Trenton’s 2014 Municipal Election season got off to a very slow start, almost two years ago. This week, less than 3 months before the May poll date, things seem to be picking up. I am not encouraged by what I see.Today that means the news about Eric Jackson and his campaign.
In today’s Trentonian there are two stories involving Mr. Jackson, both written by David Foster. In the first, Mr. Foster passes along the announcement from Julie Roginsky, a political consultant with prior experience on other recent New Jersey Democratic campaigns who has been hired to assist Mr. Jackson’s effort.
That article was noted approvingly by Jackson on his Twitter feed:
— Eric E. Jackson (@jackson4trenton) February 20, 2014
However, Mr. Jackson fails to note as approvingly, or even at all, the appearance of the second article by Mr. Foster in the Trentonian. This piece describes how a contribution of $500 at the end of 2013 to Mr. Jackson’s campaign by the firm acting as the City of Trenton’s bond counsel, McManimon, Scotland & Baumann, LLC, may be in violation of Trenton’s Pay-to-Play campaign law.
This law, passed by public referendum back in 2006, prohibits companies providing professional services to the City from making any contributions to the city’s political candidates. A violation such as the $500 contribution to the Jackson campaign may lead to the cancellation of any city contract for that firm.
Now this story is in its early stages, and there will likely be more information forthcoming soon from our city’s media about this alleged campaign finance violation.
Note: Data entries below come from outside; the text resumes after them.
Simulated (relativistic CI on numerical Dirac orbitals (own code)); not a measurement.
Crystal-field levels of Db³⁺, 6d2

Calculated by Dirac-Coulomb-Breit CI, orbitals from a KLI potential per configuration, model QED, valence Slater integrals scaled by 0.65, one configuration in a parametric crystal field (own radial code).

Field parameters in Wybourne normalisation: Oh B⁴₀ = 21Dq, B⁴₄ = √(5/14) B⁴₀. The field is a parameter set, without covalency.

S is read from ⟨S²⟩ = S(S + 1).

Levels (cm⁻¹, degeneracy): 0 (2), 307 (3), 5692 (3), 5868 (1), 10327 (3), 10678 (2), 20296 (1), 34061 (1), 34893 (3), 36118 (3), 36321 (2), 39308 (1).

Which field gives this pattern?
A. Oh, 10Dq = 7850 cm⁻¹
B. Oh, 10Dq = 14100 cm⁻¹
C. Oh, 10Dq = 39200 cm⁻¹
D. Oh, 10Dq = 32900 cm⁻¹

But I find it curious that we have heard no statement as of yet from Mr. Jackson. It is very probable that he saw the story: it was posted online last night one minute before the story about Ms. Roginsky that Eric Jackson gushed about on Twitter. Mr. Foster also writes that “Jackson did not respond to several calls for comment.”
It is also curious that we have heard no comment as of yet since Mr. Jackson prominently features this issue on his campaign website, and takes a stance that sounds to me to be even more severe and stringent than the City’s own Ordinance.
In the “Issues” section of his website, on a page titled “Ethics,” Mr. Jackson states “As Mayor, I will put in place a series of ethic reforms including an open process for all director positions, pay-to-play contribution protections, and limit political influence on zoning related issues.” [Emphasis mine - KM]
What might those “pay-to-play contribution protections” be, and how would they differ from the City’s current Ordinance? Weaker? Stronger? In the context of today’s news, what does Mr. Jackson think about our Pay-to-Play law?
Eric Jackson wants to make sure that we know he takes the issue of Ethics very seriously. In his “Issues” section, he lists only “Public Safety,” “Education” and Ethics. There are no tabbed sections for Trenton’s Finances, Taxes, Residential or Commercial Development, Unemployment, Infrastructure (including the woeful Trenton Water Works), or any others.
Just Public Safety, Education and Ethics.
To underscore his commitment to an ethical Administration, he declares
“Let me be clear, I have and will maintain a zero tolerance for any unethical behavior or actions. A true leader does not look to personally benefit on the backs and taxes of the residents.”
So let me ask: Mr. Jackson, in the context of today’s news story about an apparent Pay-to-Play violation in your campaign, what exactly do you mean by “zero tolerance?”
What does that mean in this instance? What will be the consequences of your zero tolerance policy inside your campaign, or with McManimon, Scotland & Baumann’s future with the City of Trenton under a Jackson Administration?
What does today’s story tell us about a future Jackson Administration? Also, while I have your attention, there are still several unanswered questions I raised a few months ago about your prior service to Trenton that I think it would be helpful to discuss.
You may choose to use some other medium than Twitter to reply. Sounds like you may need more than 140 characters to answer.
Oh, and Congratulations on your new consultant! Seems like she got here just in time.